Manchester Water Works to sell acreage; towns to lose revenue
Two nonprofits are finalists for buying 7,200 acres of Manchester Water Works land in four area towns, meaning less property tax money for them but more money for Water Works to replace aging water mains.
At stake is more than $780,000 in collective tax payments paid to Auburn, Hooksett, Candia and Chester.
The town of Auburn could see a net loss of about $600,000 a year - enough to fund the fire department, the library and the parks and recreation department. It also represents about $1 on Auburn's tax rate, or about $350 a year for a home assessed at $350,000, according to Town Administrator Bill Herman.
"Any tax exemption or loss of revenue, every dollar one taxpayer saves, the other taxpayers make up for," Herman said last week. "The voters of Auburn have to make a choice to reduce expenditures by that amount of money or the other taxpayers in Auburn make up the difference in their tax bills."
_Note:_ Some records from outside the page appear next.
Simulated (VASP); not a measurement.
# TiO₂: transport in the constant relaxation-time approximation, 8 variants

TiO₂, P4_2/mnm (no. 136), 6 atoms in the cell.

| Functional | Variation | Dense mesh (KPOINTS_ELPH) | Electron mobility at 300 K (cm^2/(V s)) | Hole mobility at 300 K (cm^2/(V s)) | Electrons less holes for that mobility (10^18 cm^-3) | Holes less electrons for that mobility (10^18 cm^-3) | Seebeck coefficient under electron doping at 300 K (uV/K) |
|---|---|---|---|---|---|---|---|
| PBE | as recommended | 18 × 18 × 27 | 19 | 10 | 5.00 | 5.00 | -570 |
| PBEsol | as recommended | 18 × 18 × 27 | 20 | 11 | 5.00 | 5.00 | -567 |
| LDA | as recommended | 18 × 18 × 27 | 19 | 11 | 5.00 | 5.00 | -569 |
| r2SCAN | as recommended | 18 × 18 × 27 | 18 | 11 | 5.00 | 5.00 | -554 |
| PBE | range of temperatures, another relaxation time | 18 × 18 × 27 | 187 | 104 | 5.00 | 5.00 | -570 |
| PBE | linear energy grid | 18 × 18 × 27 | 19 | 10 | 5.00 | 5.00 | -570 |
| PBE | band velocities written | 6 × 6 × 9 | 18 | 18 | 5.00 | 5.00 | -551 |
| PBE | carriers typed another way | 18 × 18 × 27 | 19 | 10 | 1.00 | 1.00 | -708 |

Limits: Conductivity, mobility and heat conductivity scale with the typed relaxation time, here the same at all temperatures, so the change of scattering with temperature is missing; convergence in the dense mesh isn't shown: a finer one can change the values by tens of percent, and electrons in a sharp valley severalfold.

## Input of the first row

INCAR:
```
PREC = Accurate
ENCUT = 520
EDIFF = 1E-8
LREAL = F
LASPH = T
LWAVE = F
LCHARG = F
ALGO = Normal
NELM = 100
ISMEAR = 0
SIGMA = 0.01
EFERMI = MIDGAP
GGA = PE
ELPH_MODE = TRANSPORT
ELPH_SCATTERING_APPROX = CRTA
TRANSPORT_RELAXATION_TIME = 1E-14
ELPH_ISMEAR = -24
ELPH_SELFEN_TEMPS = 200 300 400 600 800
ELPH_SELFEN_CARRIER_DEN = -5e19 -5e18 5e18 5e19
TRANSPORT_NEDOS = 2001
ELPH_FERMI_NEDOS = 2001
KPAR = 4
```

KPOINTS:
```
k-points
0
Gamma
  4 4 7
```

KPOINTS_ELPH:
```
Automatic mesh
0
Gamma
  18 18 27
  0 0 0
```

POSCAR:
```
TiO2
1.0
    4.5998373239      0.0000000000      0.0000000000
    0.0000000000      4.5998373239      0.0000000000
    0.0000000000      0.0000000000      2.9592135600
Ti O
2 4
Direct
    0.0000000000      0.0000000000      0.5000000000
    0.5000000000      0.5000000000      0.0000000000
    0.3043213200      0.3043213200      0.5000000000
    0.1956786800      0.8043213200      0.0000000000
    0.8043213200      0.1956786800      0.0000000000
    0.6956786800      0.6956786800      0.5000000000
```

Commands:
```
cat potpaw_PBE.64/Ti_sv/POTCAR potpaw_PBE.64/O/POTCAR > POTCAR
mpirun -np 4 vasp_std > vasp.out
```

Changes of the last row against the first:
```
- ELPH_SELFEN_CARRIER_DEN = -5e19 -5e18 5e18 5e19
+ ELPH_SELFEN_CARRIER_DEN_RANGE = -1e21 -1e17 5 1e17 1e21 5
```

Manchester Water Works paid Auburn a negotiated $670,000 payment last year for about 4,000 acres it owns in town, land used as a buffer to protect the water supply.
Herman said he would expect a nonprofit to pay at least some tax money even with its land in current use, which bases a tax bill not on its real estate market value but on its income-producing capability as if used solely for growing forest or agricultural crops.
"On average, current use is about 10 percent of what a normal tax bill would be," Herman said.
Both finalists - the Society for the Protection of New Hampshire Forests and the Southeast Land Trust of New Hampshire - plan to put the land in current use.
"They seem the best fits ... and have the ability to get this done," said Guy Chabot, deputy director for distribution at Manchester Water Works.
Chabot said officials hope to select one by year's end.
Duane Hyde, the land trust's land protection director, said he would like to work with Manchester Water Works to help the affected towns deal with the expected drop in tax revenue.
"You could phase the project, reach out to the communities and meet with them and find a way to structure the project, so they don't get an instantaneous fiscal impact," Hyde said.
On the flip side, Manchester Water Works, a city department, plans to use its tax savings to replace aging infrastructure. An extra $600,000 would allow for the replacement of 4,000 feet of water main, Chabot said.
"We've got old infrastructure," he said. "Like everyone else, we're trying to stay ahead of the curve."
Water Works serves customers in parts of Manchester, Londonderry, Goffstown, Hooksett, Bedford and Auburn. It also sells water to Pennichuck and to Derry.
For the first half of 2013, Water Works paid Auburn $340,287, Hooksett $28,252, Candia $21,791 and Chester $1,525 for property it now plans to sell, according to Chabot. The tax rates haven't been set in those towns for the second-half bills. Chabot said its overall Hooksett tax bill was a few thousand dollars higher, but Water Works expects to retain some property there, so the $28,252 represents land included in the sale.
Water Works officials eliminated two potential buyers, the Bear-Paw Regional Greenways, a land trust in Deerfield, and Green Crow, a for-profit company based in Washington state with an office in Auburn.
Chabot said the sale probably wouldn't have happened had the Legislature last year passed Senate Bill 337. That bill would have allowed Water Works to place the land in current use, substantially cutting its tax obligation.
Sen. Lou D'Allesandro, D-Manchester, one of the bill's sponsors, said the legislation got sent to study and "is pretty much a dead issue."
"I think people felt losing that amount of money would hurt" the other communities, he said.
D'Allesandro pointed out a similar situation, where Keene pays property taxes to Roxbury, a sum making up a third or more of that town's budget.
Keene paid more than $74,000 in property taxes to Roxbury last year for its ownership of 2,323 acres that includes watershed and reservoirs, according to Donna Hanscom, Keene's assistant public works director.
"It is funded by water users through the water rate charges," she said.
D'Allesandro said cutting the tax bill for Water Works would hurt the towns, but said water customers must foot the tax bills through their water rates.
Herman said Manchester Water Works and Auburn have battled in the courts for years over possible tax breaks, and the two entities eventually agreed on a payment instead of taxes, which last year amounted to $670,000, roughly 13 percent of Auburn's budget. Full-market value would have pushed the tax bill to around $825,000, he said.
For the proposed sale, both nonprofits are relying on securing a $2.2 million grant from the state Department of Environmental Services' Water Supply Land Protection Grant Program to pay for the purchase.
The Forest Society has offered $2.2 million for the land, minus certain expenses. The land trust raised its bid from $1.26 million to $2.45 million, Hyde said.
Forest Society spokesman Jack Savage said his nonprofit would love to own the property, but could do it only if it qualified for current use.
"We're not in a position to pay a large tax bill either, quite frankly," he said.